National Conference on Outdoor Recreation
The 1920 census marked a milestone in American history. It revealed that – for the first time – the urban population surpassed that of rural areas. As the number of city dwellers grew, so too did the demand for new recreation spaces. Responding to this need, driven in part by expanded access to automobiles and to leisure time, President Calvin Coolidge called a first ever “National Conference on Outdoor Recreation” in 1924.
The privately-funded gathering brought together more than 300 delegates from 128 organizations. The attendees, largely middle and upper class white men (though some women also participated), advocated for an expanded federal role in recreation. They urged the government to develop a national recreation policy, which would include an inventory of the existing sites and resources as well as guides for the construction and maintenance of local parks and playgrounds. The Rockefeller Memorial Foundation and others contributed funds to support these efforts, though interest (and financial backing) proved difficult to sustain later in the decade.

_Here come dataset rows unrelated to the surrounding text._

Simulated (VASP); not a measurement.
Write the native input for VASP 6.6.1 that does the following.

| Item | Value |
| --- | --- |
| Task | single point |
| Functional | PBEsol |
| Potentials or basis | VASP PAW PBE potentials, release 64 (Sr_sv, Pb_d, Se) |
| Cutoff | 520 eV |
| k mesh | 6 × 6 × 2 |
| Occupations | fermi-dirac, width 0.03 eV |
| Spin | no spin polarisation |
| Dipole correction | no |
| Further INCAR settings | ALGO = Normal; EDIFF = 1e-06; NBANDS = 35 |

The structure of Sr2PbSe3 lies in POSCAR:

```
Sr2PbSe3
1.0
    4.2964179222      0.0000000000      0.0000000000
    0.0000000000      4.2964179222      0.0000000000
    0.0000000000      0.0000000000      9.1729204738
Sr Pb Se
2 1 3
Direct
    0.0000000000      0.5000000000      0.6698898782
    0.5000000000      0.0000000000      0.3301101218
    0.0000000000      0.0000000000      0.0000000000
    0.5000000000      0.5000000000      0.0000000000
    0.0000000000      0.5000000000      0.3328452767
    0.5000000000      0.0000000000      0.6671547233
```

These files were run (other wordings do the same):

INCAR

While the conference itself petered out after a few years, it did manage to meet again a second time in 1928. In addition, participants produced a wide-ranging document, “National Conference on Outdoor Recreation: A Report Epitomizing the Results of Major Fact-Finding Surveys and Projects Which Have Been Undertaken Under the Auspices of the National Conference on Outdoor Recreation.” Among other subjects, the report included analysis of municipal and county parks, training programs for recreation leaders, information on industrial workers’ leisure habits from the Bureau of Labor Statistics and coordination of National Park and National Forest activities.